New Fertiliser Plant in Rwanda: A Catalyst for Agricultural Growth

A Bugesera based fertiliser blending factory that Rwanda launched on Wednesday, December 20, envisages increasing crop yields by 40 per cent, according to its owners and the Ministry of Agriculture and Animal Resources (MINAGRI).

They indicated that the Rwanda Fertiliser Blending Plant could accomplish this by blending fertilisers tailored to the specific soil and crop nutrient requirements. It will be importing fertiliser raw materials, and blending them locally.

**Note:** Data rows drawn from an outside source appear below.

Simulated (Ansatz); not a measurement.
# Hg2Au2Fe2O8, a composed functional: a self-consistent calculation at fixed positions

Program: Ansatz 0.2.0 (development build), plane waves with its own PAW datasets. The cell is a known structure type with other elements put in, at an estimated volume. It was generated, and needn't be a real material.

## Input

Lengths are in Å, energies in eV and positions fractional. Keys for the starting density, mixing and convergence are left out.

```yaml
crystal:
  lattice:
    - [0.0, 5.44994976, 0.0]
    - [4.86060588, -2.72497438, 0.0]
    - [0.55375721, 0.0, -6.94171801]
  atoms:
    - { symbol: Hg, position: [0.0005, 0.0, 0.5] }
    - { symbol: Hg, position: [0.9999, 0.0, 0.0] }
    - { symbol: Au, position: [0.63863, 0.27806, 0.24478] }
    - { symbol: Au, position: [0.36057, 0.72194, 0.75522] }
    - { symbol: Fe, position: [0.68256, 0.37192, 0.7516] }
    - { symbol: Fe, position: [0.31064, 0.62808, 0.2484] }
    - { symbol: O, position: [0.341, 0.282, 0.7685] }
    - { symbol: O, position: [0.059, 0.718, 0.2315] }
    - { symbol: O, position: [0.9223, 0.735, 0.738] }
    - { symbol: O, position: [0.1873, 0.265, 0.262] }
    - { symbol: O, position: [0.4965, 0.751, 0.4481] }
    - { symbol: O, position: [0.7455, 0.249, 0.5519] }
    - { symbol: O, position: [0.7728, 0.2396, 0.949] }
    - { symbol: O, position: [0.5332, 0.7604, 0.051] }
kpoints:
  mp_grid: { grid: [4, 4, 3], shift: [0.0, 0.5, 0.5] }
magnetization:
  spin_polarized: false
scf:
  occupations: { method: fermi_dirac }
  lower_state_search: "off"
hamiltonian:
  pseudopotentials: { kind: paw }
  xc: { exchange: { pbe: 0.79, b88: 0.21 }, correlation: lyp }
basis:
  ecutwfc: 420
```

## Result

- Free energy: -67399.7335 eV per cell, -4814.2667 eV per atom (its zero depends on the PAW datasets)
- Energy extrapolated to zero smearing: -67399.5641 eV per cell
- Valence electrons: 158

The plant is set up at the Bugesera Special Economic Zone located in Eastern Province and houses a blending unit with a production capacity of 120 tonnes per hour, equivalent to 100,000 tonnes annually, according to data from its owners.

This is higher than Rwanda’s current annual demand estimated at 85,000 tonnes of fertilisers, supplied through importation, data from MINAGRI shows.

Construction of the plant costs over $19.2 million (approx. Rwf24 billion), as per data from its owners.

It was built under Rwanda Fertiliser Company (RFC), a joint venture between Moroccan fertiliser company OCP Africa, Agaciro Development Fund, and Agro Processing Trust Corporation Ltd (APTC).

OCP Africa is a subsidiary of OCP Group, a global leader in plant nutrition, and the world’s largest producer of phosphate-based fertilisers, as per information from the firm.

On factory shareholding, OCP Africa owns 57.4 per cent of shares; Agaciro Development Fund, 32.6 per cent; while APTC has 10 per cent.

Mohamed Anouar Jamali, CEO of OCP Africa and Chairman of RFC said, “Our vision illustrated in this state-of-the-art blending plant aims to achieve 40 per cent increase in crop yield through customised formula that optimises soil health and nutrient balance,” he said.

He expressed confidence that it will have a profound impact on the agricultural value chain not only in Rwanda but throughout the entire region.

ALSO READ: Fertiliser blending plant to begin operation in May 2023

The plant is anticipated to generate approximately 50 direct jobs, facilitate the transfer of expertise to enhance Rwanda’s skills in the fertiliser industry and contribute to a 25 per cent increase in farmers’ income, thereby fostering economic empowerment, as per information from RFC.

Address challenges around fertiliser access, food security

The Minister of Agriculture and Animal Resources, Ildephonse Musafiri, said that by blending fertilisers in Rwanda, it is expected that fertiliser prices will be low, which would result in many people buying and using them.

Meanwhile, he said, fertiliser application is still at a low level in Rwanda, estimating it at an average of 60 kilogrammes of fertilisers per hectare, which negatively affects farm productivity. Yet, he said, there are developed countries that apply about 140 kilogrammes per hectare.

On factors limiting fertiliser use in the country, he cited high costs, pointing out that though the government provides fertiliser subsidy, the farmer has to pay about 60 per cent of fertiliser expenses.

“Again, as it will be producing fertiliser suitable to the soil of a given area, we hope that farm yields will increase by 40 per cent compared to our current output. That has a major impact on the food we consume in the country, our exports, and people’s nutrition in general,” he said.

“If everyone’s farmland has registered a 40 per cent increase in productivity, we would eliminate hunger within two years,” he added.

For the CEO of Agaciro Development Fund, Tesi Rusagara, the facility will not only increase financial autonomy for farmers, but it will also boost the agro-processing sector through improved production.

“It will also increase the financial autonomy of the government as localised production will reduce the import bill, but also enhance our export base,” she said, pointing out that the facility’s production capacity exceeds the domestic fertiliser demand.

Godfrey Bagire, a farmer in Nyagatare District, said that fertiliser application was based on a generic formula, expressing optimism that the factory will help address delays in access to fertilisers.

“We are happy that the factory is launched in the country, which will enable us to access quality fertiliser close to us,” he said.